In reproducible computational research, “all details of the computations — code and data — are made conveniently available to others” \citep{Donoho_2009}. Strictly speaking, a promise in a published paper to make code and/or data “available upon request” is not a reproducible practice: digital artifacts should already be in a suitable repository. For code, we have the framework of open-source software, with its licensing and tooling ecosystem. The case of data is, in many ways, different. Raw data are considered by US law as facts, and not protected by copyright. But the manner of “selection, coordination or arrangement” of data can be considered an original work, and copyright applies. Principles and practices for open data are better established than is the case for code, with several funding agencies now mandating a Data Management Plan as part of grant proposals.

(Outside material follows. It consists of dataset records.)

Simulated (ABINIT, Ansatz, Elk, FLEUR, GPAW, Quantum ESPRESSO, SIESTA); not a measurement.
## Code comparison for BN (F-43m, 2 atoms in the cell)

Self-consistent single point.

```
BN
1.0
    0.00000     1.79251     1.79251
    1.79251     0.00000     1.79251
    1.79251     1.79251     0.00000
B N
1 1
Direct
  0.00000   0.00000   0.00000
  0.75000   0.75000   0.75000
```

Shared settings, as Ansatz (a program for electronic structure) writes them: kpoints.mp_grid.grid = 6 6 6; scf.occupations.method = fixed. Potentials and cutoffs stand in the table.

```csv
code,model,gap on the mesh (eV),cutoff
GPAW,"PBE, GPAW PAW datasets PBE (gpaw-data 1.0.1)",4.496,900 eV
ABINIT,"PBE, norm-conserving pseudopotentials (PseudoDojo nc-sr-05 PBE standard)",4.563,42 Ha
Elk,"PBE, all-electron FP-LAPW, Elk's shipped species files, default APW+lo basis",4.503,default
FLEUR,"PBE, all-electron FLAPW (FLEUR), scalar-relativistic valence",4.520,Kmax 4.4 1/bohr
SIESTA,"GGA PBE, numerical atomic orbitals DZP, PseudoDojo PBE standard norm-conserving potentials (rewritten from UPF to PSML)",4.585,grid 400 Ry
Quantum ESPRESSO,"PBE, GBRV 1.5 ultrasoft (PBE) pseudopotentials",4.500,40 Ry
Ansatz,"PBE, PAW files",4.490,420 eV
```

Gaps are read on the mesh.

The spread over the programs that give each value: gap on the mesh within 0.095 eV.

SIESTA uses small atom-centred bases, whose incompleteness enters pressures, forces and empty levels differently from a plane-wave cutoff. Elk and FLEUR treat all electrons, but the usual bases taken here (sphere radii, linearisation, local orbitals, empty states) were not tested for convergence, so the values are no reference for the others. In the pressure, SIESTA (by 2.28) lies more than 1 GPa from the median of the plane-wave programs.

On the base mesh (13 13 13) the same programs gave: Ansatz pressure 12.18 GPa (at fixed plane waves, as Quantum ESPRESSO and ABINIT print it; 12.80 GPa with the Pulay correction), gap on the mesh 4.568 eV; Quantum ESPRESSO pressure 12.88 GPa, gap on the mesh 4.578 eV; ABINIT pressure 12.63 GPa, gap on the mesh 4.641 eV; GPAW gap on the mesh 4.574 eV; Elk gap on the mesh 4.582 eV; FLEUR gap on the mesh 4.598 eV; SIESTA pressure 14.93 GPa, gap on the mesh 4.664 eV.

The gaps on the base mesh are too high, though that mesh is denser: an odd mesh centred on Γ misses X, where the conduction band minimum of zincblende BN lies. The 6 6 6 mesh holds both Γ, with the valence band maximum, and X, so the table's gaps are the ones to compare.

Good data management is a basic responsibility of all researchers, but it remained a fuzzy concept until recently. Through the coordinated work of representatives from interested communities (researchers, publishers, funders, archivists, and more), we now have the
FAIR Principles: digital artifacts of research should be Findable, Accessible, Interoperable and Reusable (FAIR,
https://www.force11.org/group/fairgroup/fairprinciples) for machines and for people
\citep{Wilkinson_2016}. These high-level principles guide technology choices, practices, and standards. For example, the Findable principle leads to the practice of describing data with metadata, assigning to it a unique and persistent identifier, and registering the data in a searchable index. To be Accessible, data should be retrievable at any time using its unique identifier. By being Interoperable, data can integrate with other data and with standard workflows, which means using a shared language in metadata. The Reusable principle implies that data products should be released with a standard reuse license—typically a Creative Commons Attribution license (CC-BY,
https://creativecommons.org/licenses/by/4.0/) or a Creative Commons public-domain dedication (CC0,
https://creativecommons.org/publicdomain/zero/1.0/). Of course, exceptions to sharing data must be made for research involving human subjects, when privacy concerns take precedent.